EDITORIAL: The NSA Under a Microscope
12/23/2013, 3 p.m.
Whether you consider Edward Snowden a hero or a traitor, his revelations about the inner workings of the National Security Agency (NSA) has turned the super-secretive agency on its head.
Snowden, a former NSA contractor, walked away from the agency with what NSA brass now admits is at least 1.7 million files. Over the past several months, the world has learned more about the National Security Agency that it wanted them to know.
It spied on foreign leaders, aid agencies, allies and dissenters in this country and the NSA is deeply involved in the targeted U.S. killings in countries including Yemen, Somalia, Pakistan and Afghanistan. The spying on them angered leaders like Dilma Rousseff of Brazil and damaged relations.
The NSA has been using Verizon and other telephone companies to siphon off customers’ calls.
Like a vacuum cleaner, the NSA has been sucking up Americans’ telephone, email, text and other communications data – called “metadata” and placed all of that in a massive database of citizens’ calls. The random collection of this information is ostensibly to track, monitor and catch terrorists. The NSA has been doing so even though most of us in this country aren’t terrorists, will never be, and pose no threat to the United States.
Yet the NSA sees fit to intrude into every aspect of our lives.
Of course, politicians have a tendency to feel that they know what’s best for us, tell the public what’s good for them and what they need. Not surprisingly, President Obama, national security officials and others in government, have been on a charm offensive since the Snowden leaks began, trying to soothe us, telling us that this massive invasion of privacy by the NSA is necessary to keep us safe. At the same time, they’ve insisted that everything they were doing was constitutional.
However, just this past week, U.S. District Judge Richard Leon, in a somewhat caustic ruling, described the scope and reach of the NSA’s programs as “Orwellian,” and questioned the constitutionality of the NSA gathering Americans’ telephone records.

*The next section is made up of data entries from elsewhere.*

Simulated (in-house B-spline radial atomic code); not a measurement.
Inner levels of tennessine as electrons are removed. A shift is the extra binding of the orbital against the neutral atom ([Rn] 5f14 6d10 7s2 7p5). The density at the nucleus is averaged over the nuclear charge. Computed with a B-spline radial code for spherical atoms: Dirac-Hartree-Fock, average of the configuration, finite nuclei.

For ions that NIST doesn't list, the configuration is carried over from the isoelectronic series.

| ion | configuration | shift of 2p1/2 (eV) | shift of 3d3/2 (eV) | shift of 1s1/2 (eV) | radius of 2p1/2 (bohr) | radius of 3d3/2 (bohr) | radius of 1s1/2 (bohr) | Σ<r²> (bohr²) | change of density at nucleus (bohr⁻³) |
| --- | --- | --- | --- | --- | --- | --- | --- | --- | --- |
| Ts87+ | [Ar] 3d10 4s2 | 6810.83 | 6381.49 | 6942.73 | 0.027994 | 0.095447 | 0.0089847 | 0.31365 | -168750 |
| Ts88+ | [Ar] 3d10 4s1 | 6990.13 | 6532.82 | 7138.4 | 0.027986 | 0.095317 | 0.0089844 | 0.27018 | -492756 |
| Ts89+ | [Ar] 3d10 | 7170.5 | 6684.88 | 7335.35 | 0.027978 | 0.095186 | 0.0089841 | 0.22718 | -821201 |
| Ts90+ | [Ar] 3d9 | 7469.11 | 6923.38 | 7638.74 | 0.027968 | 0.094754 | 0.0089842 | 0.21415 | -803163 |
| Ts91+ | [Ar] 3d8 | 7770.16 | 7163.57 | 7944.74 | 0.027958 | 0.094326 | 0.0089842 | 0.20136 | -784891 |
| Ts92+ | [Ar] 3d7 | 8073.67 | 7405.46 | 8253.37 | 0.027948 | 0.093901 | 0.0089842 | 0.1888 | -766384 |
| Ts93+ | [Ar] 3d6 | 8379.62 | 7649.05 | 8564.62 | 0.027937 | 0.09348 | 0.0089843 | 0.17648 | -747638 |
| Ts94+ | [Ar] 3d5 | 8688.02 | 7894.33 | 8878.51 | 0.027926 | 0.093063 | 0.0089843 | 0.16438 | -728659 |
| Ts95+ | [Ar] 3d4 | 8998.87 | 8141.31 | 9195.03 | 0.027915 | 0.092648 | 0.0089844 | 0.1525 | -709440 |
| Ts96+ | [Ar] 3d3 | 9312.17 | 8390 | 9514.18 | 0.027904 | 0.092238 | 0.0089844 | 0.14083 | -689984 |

Leon noted that the lawsuit filed by conservative activist Larry Klayman has “demonstrated a substantial likelihood of success,” based on the Fourth Amendment’s protection of privacy and prohibition of unreasonable searches.
“I cannot imagine a more ‘indiscriminate’ and ‘arbitrary invasion’ than this systematic and high-tech collection and retention of personal data on virtually every single citizen for purposes of querying and analyzing it without prior judicial approval. Surely, such a program infringes on ‘that degree of privacy’ that the founders enshrined in the Fourth Amendment,” Leon asserted.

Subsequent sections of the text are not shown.